From Chapter Two
Radical Awakening

Steve started to practice Zen meditation when he was nineteen. He loved to sit in silence. Although he had many big openings, brief tastes of silence, a voice would always say, "This isn't it, keep going." One night, getting ready for bed, he said to himself, "I'm ready." He was newly married, very happy in every area of his life. He didn't even know what it meant, just, "I'm ready." He went to sleep.

"I woke up in the morning and sat to meditate. I heard the sound of a bird outside. The question spontaneously arose, 'Who hears that sound?' It wasn't a question of my mind. It was as if something questioned itself. I'd never heard such a question. It just spoke itself. 'Who hears that sound?' "

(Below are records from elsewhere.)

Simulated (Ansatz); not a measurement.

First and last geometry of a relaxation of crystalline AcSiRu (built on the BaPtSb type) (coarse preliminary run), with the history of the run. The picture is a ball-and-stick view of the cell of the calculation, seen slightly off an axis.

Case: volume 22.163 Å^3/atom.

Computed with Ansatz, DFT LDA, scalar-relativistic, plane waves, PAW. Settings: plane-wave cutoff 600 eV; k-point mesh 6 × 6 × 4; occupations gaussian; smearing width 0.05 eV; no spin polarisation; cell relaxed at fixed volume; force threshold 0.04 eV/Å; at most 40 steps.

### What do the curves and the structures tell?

As soon as the question spoke itself, everything turned upside down and inside out. I was the bird, I was the hearing, and I was the sound. I was all just one thing. All of a sudden there was no more reason to sit, of course. I hopped up. 'I wonder if I am also the stove?' I asked myself. So I walked out into the living room and I looked at the stove. 'I'll be damned, I'm the stove, too!' I realized. And so it went. Like a child, very innocent. I didn't feel 'Wow I've arrived, I've got it, I'm enlightened.' None of that was in my mind. It was just the recognition.

"I opened the bedroom door. Annie was sleeping. And it was the same. 'There I am, I am sleeping.' And then there was the experience of love. I am that, too. I am that love. It was just a childlike investigation of 'I am everything,' but in a very innocent way. In no way spiritual, and in no way holy. In no way hierarchical, just very, very humbling.

"About a half an hour later, there was a further waking up, even out of that oneness. There was an awareness of... who knows what? There is something, or nothing, that exists when even an experience of oneness disappeared. Something that remains ever awake."

Over the last twelve years, I have spoken to thousands of people who have had similar moments of a shift of consciousness. These moments have changed who they know themselves to be and the nature of the world around them. While some are notable teachers and writers, the majority are ordinary people leading everyday lives. These breakthrough moments may or may not lead to a sustained transformation, but their increased frequency is remarkable.

We will call such a shift in awareness a "radical awakening." It is the moment when you taste reality outside the limiting confines of the mind, when you know yourself to be limitless, much bigger than, yet containing the body, beyond birth and death, eternally free. Despite the activity of thought and feeling, you know yourself to be the silence experiencing that movement. It is the moment when you can intuit the real potential of life, free from the incessant mental machinery of complaint and ambition. A radical awakening often releases a tidal wave of creativity and generosity of spirit, a natural impulse to serve and contribute. In these moments, we know that love is who we are, not something we sometimes feel.

Such an acute glimpse of freedom from the mind is a huge moment. We realize that almost all our suffering is caused by our addiction to untested beliefs. We can, at least temporarily, let go of our preoccupation with fear and desire and have direct contact with what is real, what is present. A radical awakening rips the veil of our preoccupation with a personal life, often so much that we acquire ongoing access to reality as peaceful and infinite, even in the midst of external noise.

Stephan was driving on the freeway when the veil lifted:

Suddenly everything shifted. I was this vast expanse of space, 'Stephan' was in this space; infinitely expanded. Energy was rushing through the body. I had never had powerful energy experiences before. It was a feeling of tremendous empowerment. Everything since then has been contained in that awakening. That initial moment was like a seed. Everything else has grown from that. In the last twelve years it has been like I've been catching up to that awakening and fully experiencing it. There is just this present moment with nobody here. Now it is no longer an experience; it just is, ordinary.